At 14, I lost my brother who was 19. He was the only boy in the family - our hero. His death came unexpected as the angel came to take him in his sleep. I can still remember the vivid scene of his last night, and the moment dad discovered his death. We were taken aback. Usually, every morning he would take my dad's car to perform his subh prayers at the mosque. Somehow, he didn't get up that morning. Even I woke up late, with my stepmom knocking on my door. I went down for breakfast after my prayers. Before leaving for office, I heard dad knock on my late brother's door. There wasn't any answer. Dad opened the door, and then I heard him shout. Was dad mad at bro for not getting up? What was wrong? Then, I realised, it wasn't a shout. It was a wail. I ran up, and dad was already crying. There, on the bed, was my only brother, as still as a dead body. And he wasn't breathing. My sister shot from her room, awaken by her doze with her baby. We stood there, touching him in disbelief. The tears began to roll. Dad positioned him accordingly and asked me to make a phone call to a neighbour. He sat by the bed trying to digest the situation.

I was trembling already and I ran to the phone. My sis tagged behind me, and she was asking me questions: "why? how?". Suddenly, I was no longer the 14 year old girl, but a grown up taking control of the situation. I just shook my head. When I told the pakcik that "abang dah meninggal", he kept asking me, "abah ke abang?". I guess it was difficult to accept such breaking news. Dad was 54 then, while my brother was 19. It was perhaps more acceptable if the older went away first. The rest of the day was tiring for me as I was often beckoned by visitors to relate the actual story of how it happened.

As a teenager, I used to ask the question, "Why do the people I love most leave me?" And, upon pondering, I remember what my aunt said: "Allah takes those He loves".

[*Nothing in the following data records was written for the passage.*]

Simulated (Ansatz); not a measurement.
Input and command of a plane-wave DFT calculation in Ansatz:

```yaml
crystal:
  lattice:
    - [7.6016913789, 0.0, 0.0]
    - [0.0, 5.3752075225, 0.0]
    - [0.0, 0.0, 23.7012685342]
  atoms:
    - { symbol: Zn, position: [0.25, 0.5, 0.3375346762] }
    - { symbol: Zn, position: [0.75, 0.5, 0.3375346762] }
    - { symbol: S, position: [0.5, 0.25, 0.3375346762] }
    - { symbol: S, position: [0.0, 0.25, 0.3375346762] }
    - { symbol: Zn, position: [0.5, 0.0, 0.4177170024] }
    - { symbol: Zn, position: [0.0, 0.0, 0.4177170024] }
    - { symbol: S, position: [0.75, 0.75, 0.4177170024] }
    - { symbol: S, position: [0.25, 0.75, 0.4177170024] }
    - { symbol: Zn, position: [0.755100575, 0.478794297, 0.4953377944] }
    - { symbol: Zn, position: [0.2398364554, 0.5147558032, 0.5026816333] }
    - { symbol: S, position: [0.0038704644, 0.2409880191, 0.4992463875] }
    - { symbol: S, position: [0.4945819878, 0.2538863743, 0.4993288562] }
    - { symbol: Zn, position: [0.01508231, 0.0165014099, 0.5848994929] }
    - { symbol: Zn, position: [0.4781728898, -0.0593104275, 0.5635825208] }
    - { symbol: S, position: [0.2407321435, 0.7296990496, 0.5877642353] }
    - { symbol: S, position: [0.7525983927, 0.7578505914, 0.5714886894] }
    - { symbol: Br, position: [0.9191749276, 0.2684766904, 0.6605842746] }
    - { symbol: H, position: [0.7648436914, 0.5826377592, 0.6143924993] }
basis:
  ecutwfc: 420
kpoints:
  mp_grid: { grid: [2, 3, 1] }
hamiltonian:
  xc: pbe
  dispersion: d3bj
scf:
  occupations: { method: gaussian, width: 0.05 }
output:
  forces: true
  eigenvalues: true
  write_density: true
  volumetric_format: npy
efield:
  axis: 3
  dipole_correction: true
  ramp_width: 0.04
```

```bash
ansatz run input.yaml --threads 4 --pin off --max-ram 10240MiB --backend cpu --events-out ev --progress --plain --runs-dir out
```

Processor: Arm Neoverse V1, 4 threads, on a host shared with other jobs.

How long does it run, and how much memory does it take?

By now, I have lost more people throughout the years. My grandma (my late mom's side) passed away in 2005. Uncles and aunts, cousins and friends. Still, I don't know how I'd cope if the people very close to me left me to meet our creator. Even the thought can make the tears roll, the body tremble and the mind amiss.

Pause to reflect:
Let memories of good moments be kept in the heart, while new steps taken for the future. Although great people bring such enormous impact to your life, the loss is nothing close to losing in a battle. It's a different loss.